Matriarchs of Grand Marais: Portraits honor women who shaped our community
On a late summer afternoon, Anna Hamilton stepped into a modest artist studio tucked inside Jan Attridge’s home. Displayed on an easel was a portrait of Anna and her sister Sarah — the latest addition to The Matriarchs of Grand Marais, a portrait series celebrating women whose work has helped shape the Grand Marais community.
“The painting is incredible, and the honor is incredible,” said Hamilton, who co-founded the non-profit Hamilton Habitat with her sister. “It’s called The Matriarchs, and I’m not really certain what that means.”
Attridge, who has lived and painted in Grand Marais since 2005, explains the title. “I thought, this is a town of matriarchs,” she said. “Women who had dreams, involved their families, kept them growing, and connected with the whole community.”

Jan Attridge and Anna Hamilton with portrait
A portrait series rooted in community
Attridge has painted 9 portraits for the series, which now includes names and faces familiar to Cook County residents: Ann Jorgenson of Java Moose, artist Betsy Bowen, Sue Hennessy of the Grand Marais Playhouse, Deb Benedict of WTIP, Sherrie Lindskog of World’s Best Donuts, Lois Eyink, Jan Smith, Anna and Sarah Hamilton, and Joan Farnam.
The series began when Attridge painted Jorgenson as a birthday gift, a project that grew into an ongoing series to honor local women.
Anna Hamilton’s mark on Cook County
Hamilton and her sister Sarah have left their imprint on Cook County in more ways than one. For decades, they ran restaurants that became gathering places for locals and tourists alike, including Trail Center, My Sister’s Place and Huey’s Taco House.
More recently, the Hamilton sisters turned their energy to one of the county’s toughest challenges: affordable housing. In 2018, they launched Hamilton Habitat, a nonprofit that builds homes at cost and sells them directly to residents in Cook County.
“We just thought, what the heck could be so hard about building a house? So we did it,” Hamilton said. “We don’t make money on these projects. We want people to own their homes. Equity is sometimes the only thing the working stiff ever gets out of all their labor.”
So far, Hamilton Habitat has completed nine homes, with two more under construction this winter.

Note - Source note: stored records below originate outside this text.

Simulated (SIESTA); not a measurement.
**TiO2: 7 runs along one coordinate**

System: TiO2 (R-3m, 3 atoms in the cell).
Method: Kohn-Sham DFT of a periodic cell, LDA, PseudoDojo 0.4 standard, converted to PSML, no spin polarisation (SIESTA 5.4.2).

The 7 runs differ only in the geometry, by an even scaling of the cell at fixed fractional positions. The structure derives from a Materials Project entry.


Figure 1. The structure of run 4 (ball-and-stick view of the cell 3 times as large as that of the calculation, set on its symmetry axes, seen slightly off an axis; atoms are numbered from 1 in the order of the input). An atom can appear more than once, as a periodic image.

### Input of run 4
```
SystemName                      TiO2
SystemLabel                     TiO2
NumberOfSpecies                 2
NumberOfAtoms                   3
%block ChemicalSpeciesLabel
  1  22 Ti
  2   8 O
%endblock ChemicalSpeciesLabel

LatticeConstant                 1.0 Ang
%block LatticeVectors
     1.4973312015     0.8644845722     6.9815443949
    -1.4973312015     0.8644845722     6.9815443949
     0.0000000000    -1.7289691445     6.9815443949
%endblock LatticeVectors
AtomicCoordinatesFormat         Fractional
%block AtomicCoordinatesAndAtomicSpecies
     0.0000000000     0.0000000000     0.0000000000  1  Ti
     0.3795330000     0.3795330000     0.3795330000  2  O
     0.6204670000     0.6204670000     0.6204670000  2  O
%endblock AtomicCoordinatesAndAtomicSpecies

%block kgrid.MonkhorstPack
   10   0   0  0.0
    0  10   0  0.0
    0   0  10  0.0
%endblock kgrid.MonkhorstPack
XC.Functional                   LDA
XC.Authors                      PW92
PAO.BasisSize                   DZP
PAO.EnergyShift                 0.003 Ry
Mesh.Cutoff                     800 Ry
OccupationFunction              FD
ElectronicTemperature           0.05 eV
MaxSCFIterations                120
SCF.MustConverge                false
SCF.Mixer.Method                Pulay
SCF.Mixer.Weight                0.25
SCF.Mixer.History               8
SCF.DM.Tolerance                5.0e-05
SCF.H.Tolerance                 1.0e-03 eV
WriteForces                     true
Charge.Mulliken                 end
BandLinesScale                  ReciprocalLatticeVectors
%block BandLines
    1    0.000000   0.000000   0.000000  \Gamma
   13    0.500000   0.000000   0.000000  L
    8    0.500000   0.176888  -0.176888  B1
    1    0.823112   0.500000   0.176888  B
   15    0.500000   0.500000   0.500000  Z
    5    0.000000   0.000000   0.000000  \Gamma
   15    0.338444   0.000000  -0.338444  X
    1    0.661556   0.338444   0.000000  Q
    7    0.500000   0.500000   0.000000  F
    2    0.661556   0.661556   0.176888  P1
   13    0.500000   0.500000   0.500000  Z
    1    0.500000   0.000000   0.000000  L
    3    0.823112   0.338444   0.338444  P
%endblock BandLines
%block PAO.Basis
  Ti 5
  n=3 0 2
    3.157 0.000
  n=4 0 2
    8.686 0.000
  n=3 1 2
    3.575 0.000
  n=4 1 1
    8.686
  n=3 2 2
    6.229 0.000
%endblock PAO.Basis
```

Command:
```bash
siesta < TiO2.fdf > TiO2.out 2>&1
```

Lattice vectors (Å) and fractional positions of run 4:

“It’s not that we’re doing great things,” Hamilton said. “It’s that we’re doing something.”
A lifetime of painting people
For Attridge, the Matriarchs project is the latest chapter in a lifetime of painting the people around her. Raised in rural Marshall, Minn., she began with portraits of neighbors and small-town life.
Her career later took her to Minneapolis, where she worked at the Guthrie Theater and Minnesota Opera, dyeing costumes and painting large scenic backdrops. Those years, she said, gave her the technical discipline she still relies on in her portrait work.
In the 1970s, Attridge turned her attention to activism, painting leaders of the American Indian Movement such as Clyde Bellecourt and John Trudell. She immersed herself in survival gatherings and protests, documenting a moment of change for Native communities.
Now, in Grand Marais, her focus is on the women who make the town run. As she flips through her book of portraits, each face prompts a story: a family business passed down, a theater kept alive, a nonprofit built from scratch.
Honoring the everyday leaders
For Attridge, the definition of a matriarch is simple.
“It’s watching a woman have a dream, then figure out how to do it, working through the problems until it becomes real,” she said.
Hamilton, still staring at her own portrait, admits the word feels heavy. But she agrees that the women who choose to stay in Cook County often do so out of a sense of purpose. “The people that choose to live here need it,” she said. “They need the woods, the water. This place saved me. And that’s part of why we do what we do.”
Attridge nodded. “That’s exactly why I’m doing this. Thank you, God.”
With each brushstroke, she continues to honor the women who keep Grand Marais rooted and resilient.